Killings by Belgian inmate treated as terror; IS claims role
The convict who stabbed two police officers in the city of Liege and used their handguns to kill them and a bystander was a "soldier of the caliphate," IS said in a brief statement on the site of its Aamaq news agency
A Belgian prison inmate who killed four people while on furlough committed "terrorist murder" and likely intended to cause more harm, prosecutors said on Wednesday as authorities searched for possible accomplices and the Islamic State group claimed responsibility for the bloodshed.
The convict who stabbed two police officers in the city of Liege and used their handguns to kill them and a bystander was a "soldier of the caliphate," IS said in a brief statement on the site of its Aamaq news agency.
Such wording is typical of the claims IS makes even when slaying suspects have not been linked directly to the terror group. Belgian authorities have not said if they have evidence the inmate had vowed allegiance to IS or was acting on its orders.
Interior Minister Jan Jambon noted that Benjamin Herman, the Belgian national named as the Liege killer, killed a fourth person on Monday night away from the eastern industrial town.
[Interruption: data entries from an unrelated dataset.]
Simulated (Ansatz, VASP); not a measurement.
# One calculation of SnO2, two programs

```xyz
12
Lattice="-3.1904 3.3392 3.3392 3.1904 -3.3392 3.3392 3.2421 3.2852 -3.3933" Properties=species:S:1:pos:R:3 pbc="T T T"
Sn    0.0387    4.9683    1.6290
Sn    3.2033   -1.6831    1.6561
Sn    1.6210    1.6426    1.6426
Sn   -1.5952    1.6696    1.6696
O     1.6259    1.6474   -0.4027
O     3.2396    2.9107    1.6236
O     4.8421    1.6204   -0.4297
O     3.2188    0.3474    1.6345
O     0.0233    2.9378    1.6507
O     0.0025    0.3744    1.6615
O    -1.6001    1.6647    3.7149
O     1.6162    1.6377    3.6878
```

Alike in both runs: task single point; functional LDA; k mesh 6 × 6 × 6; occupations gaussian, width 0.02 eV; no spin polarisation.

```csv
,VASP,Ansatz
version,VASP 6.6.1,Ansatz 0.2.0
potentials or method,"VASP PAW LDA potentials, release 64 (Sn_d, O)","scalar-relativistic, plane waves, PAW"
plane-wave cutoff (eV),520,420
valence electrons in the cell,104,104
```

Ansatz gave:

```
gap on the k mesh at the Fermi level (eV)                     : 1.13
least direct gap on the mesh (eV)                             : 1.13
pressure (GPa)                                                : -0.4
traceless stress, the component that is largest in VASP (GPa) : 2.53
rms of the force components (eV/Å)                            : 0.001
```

Herman, 31, a convert to Islam, was known to local authorities as a repeat offender involved in petty crime and drugs. He spent most of his time in prison since 2003 and was on a two-day leave when he launched his attack. Police shot him dead not long after.
Officials said today that the death toll from the attack outside a Liege cafe might have been higher if the bar owner and a cleaning lady had acted with less skill and courage.
Herman first stabbed the officers repeatedly from behind with a knife, stole their handguns and shot them as they lay on the ground.
The cafe owner quickly hustled patrons out of sight as the gunman went in and out of the establishment. Crossing the road, Herman shot a 22-year old passenger in a car and shouted "Allahu akbar," the Arabic phrase for "God is great," several times, authorities said.
Herman then took a cleaning woman hostage at a nearby school. Imaankaf Darifa, the hostage, told The Associated Press she tried to keep him away from the children.
"I told him: 'You are in a school here, you cannot come in a school, it is not right what you are doing,'" Darifa recalled.
Her captor asked if she were Muslim and she told him she was. He then asked if she were observing the holy month of Ramadan.
"I answered yes. So he told me, 'I won't harm you,'" Darifa said.
She said Herman directed her to ask the police stationed outside the school to leave. When the officers refused to do so, the gunman threw out his identity card.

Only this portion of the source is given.